Tesco’s takeover of Booker has been given the go-ahead by the Competition and Markets Authority (CMA).
This follows the competition watchdog’s examination of all the submissions it received since the deal was given provisional clearance in November.
The CMA concluded that Tesco, as a retailer, and Booker, as a wholesaler, do not compete head-to-head in most of their activities.
It also decided that, although Booker supplies shops that do compete with Tesco, the wholesaler couldn’t directly influence this competition as retailers are free to set their own prices and choose which lines to stock.
As part of its investigation, the CMA surveyed hundreds of retailers which showed that most shops use more than one wholesaler and frequently switch. A quarter of symbol group retailers and a third of independent shops switched at least once a month.

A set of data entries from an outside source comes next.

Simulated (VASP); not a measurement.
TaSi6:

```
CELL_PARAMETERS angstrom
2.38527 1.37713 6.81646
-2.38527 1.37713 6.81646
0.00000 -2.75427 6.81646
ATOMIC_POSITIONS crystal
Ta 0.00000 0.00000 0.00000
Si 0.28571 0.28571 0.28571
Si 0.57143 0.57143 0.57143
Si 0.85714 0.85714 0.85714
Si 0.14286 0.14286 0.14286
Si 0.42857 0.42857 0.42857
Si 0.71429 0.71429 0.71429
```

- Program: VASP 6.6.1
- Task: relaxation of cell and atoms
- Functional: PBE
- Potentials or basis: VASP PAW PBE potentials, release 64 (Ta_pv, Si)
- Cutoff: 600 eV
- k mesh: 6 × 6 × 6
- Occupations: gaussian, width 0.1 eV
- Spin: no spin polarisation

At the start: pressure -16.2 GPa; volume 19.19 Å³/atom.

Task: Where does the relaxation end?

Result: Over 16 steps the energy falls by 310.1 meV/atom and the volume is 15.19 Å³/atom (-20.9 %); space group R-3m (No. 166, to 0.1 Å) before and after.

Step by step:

In addition, almost half of symbol group retailers surveyed and more than a third of independent retailers said that if Booker were to raise prices after the merger with Tesco, they might stop buying from Booker altogether. And only around a fifth would continue buying the same volumes from Booker, alongside their other wholesalers.
Given Tesco’s influence generally in the retail sector, the CMA also examined whether the merged company could raise prices or reduce service quality at either the wholesale or retail levels. It found that existing strong competition in wholesale and retail made this unlikely.
The CMA also noted that if Booker could get keener prices for its goods from suppliers, this might actually intensify competition in the wholesale market, leading to cheaper prices for the shoppers and caterers Booker supplies.
Simon Polito, Chair of the inquiry group, said: “We have carefully listened to feedback from retailers and wholesalers who operate in what are highly competitive UK retail and wholesale sectors. Retailers have told us that they shop around for the best prices and service from their wholesaler, and we are confident that this will continue after Tesco buys Booker.
“This has been an important investigation for us. Millions of people use their local supermarket or convenience store to buy their groceries or essentials, so it is vital that they have enough choice to secure the best deal for them. Having examined the evidence in depth, we are satisfied this will remain the case following the merger.”